Any food leftover from breakfast found its way into lunch, and any leftovers from dinner were certain to be a part of breakfast the next day. Scraps became ingredients for stocks, seeds were replanted, and no morsel was ever too small not to save.
One of my earliest memories of a cookbook was from first grade. My mom gave me money for our school book sale and I remember excitedly picking out a book with a beautiful bowl of food on the front. When my mom picked me up that afternoon, I was eager to show her my purchase. She was pleased because it would teach me how to set a table, and MeMaw was excited because it would teach me more about cooking. A section in the book titled How to Be a Good Cook
provided simple advice: eat and enjoy the food you have made, and share it when you can. I still have that cookbook and it has always inspired me to write one of my own. I would have never guessed my cookbook would be about leftovers, but then again, leftovers have always been a part of my life in some way or another.
Some of the greatest Southern dishes originated from leftovers. In the South, we turn what others throw away into delicacies—hushpuppies, boudin, and gumbo all take their essence from leftovers. Whether using leftover cornmeal to make hushpuppies, every bit of a hog to make boudin, or leftover scraps of sausage, seafood, or fowl for gumbo, Southern cooks have learned to create meals using whatever ingredients are readily available. Some Southern traditions, such as red beans and rice Mondays, grew from the habit of finishing leftover pork chops, ham, or a hambone from Sunday’s dinner while the laundry was being done.
Everyone in the South has their favorite recipes for these classics. This book takes the last bit of leftovers from those recipes and repurposes them into brand-new tasty offerings while saving on money. These simple home-cooking recipes use the time-saving advantage of leftovers along with easy-to-find ingredients.
Let’s begin by thinking outside the box. Yes, think outside the icebox full of leftovers and see leftovers as start overs
to save time, food, and money.
MAKEOVER MY LEFTOVER
Working in the restaurant industry for more than twenty years, I saw my fair share of food waste. From the kitchen in the back of the house to the customers in the front, refusal to make use of ingredients or take home to-go boxes was a daily reality. My MeMaw’s lesson of valuing food always weighed on me. I began to write short suggestions for the leftovers on to-go boxes, and to my delight, more customers began to take them home.
After suffering a stroke, I left the restaurant business but could not forget about the food waste. A chef friend suggested I start a food blog. I did. When I started my blog, Makeover My Leftover, in 2014, my main goal was to help just one family save food and money. Most food waste occurs in the home, so I focused on my own. Did the girl who grew up being taught to value food become a woman who wasted it? Sadly yes.
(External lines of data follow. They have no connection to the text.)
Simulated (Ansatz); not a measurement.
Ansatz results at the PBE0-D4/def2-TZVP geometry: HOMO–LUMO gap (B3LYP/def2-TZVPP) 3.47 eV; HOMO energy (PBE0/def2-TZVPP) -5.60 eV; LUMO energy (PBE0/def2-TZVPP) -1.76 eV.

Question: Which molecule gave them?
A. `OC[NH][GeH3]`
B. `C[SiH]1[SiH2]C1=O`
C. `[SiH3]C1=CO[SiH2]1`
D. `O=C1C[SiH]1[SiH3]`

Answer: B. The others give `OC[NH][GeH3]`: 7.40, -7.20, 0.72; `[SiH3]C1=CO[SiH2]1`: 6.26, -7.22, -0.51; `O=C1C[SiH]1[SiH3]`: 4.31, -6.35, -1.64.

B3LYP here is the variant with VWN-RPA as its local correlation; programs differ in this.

I kept a close eye on what food was being wasted, and to my surprise it was coming right off the plates of my family. I then realized it was the plate size. We were each loading our dish, but it was more than we could eat. I donated my big, beautiful, deep plates and purchased smaller ones, and to my satisfaction that food stopped going into the trash.
The rest of the food in my trash was scraps.
This set me on the journey of developing recipes for leftover scraps, such as apple or pineapple cores and banana peels. (Want to keep your roast moist? Toss in a banana peel as it cooks!) It also got me started on composting.
I began sharing my discoveries about food waste on my blog, mainly as a record of my own. I had the crazy idea that I could have a food blog that simply offered tips and suggestions without recipes. I didn’t want to contribute to food waste by having readers buy all the ingredients for a recipe when they could possibly substitute with items they already had on hand. The number of people who requested a recipe began to grow. I quickly realized my original idea was not completely working, so I started offering recipes along with the tips and suggestions.
Soon after I began Makeover My Leftover, it was featured on a news segment called Money Mondays.
I happily realized that my new purpose and passion could be to help others save food and money. I began to teach food-waste workshops.
Here are a few tips to help save food that I highlight in my workshops:
1. Be Safe: The FDA recommends that refrigerators be kept at 40 degrees or below and freezers at 0 degrees or below for food safety. Leftovers should not be left out at room temperature for longer than two hours. A tip I recommend is freezing a container of water and placing a penny on top of the water. If you later find that the penny sank partially or all the way into the water, it’s a good indication that the power went out and for how long. Of course, the old adage when in doubt, throw it out
can be followed.
Filming the TV premiere of Makeover My Leftover.
2. Take the Challenge: Don’t think you have much food waste? For one week, keep a separate bag of all peelings, scraps, discarded leftovers from home and restaurants, and spoiled food. At the end of the week, you can see all your food waste. They say out of sight means out of mind, and they also say seeing is believing. How much money is in that one bag of food trash?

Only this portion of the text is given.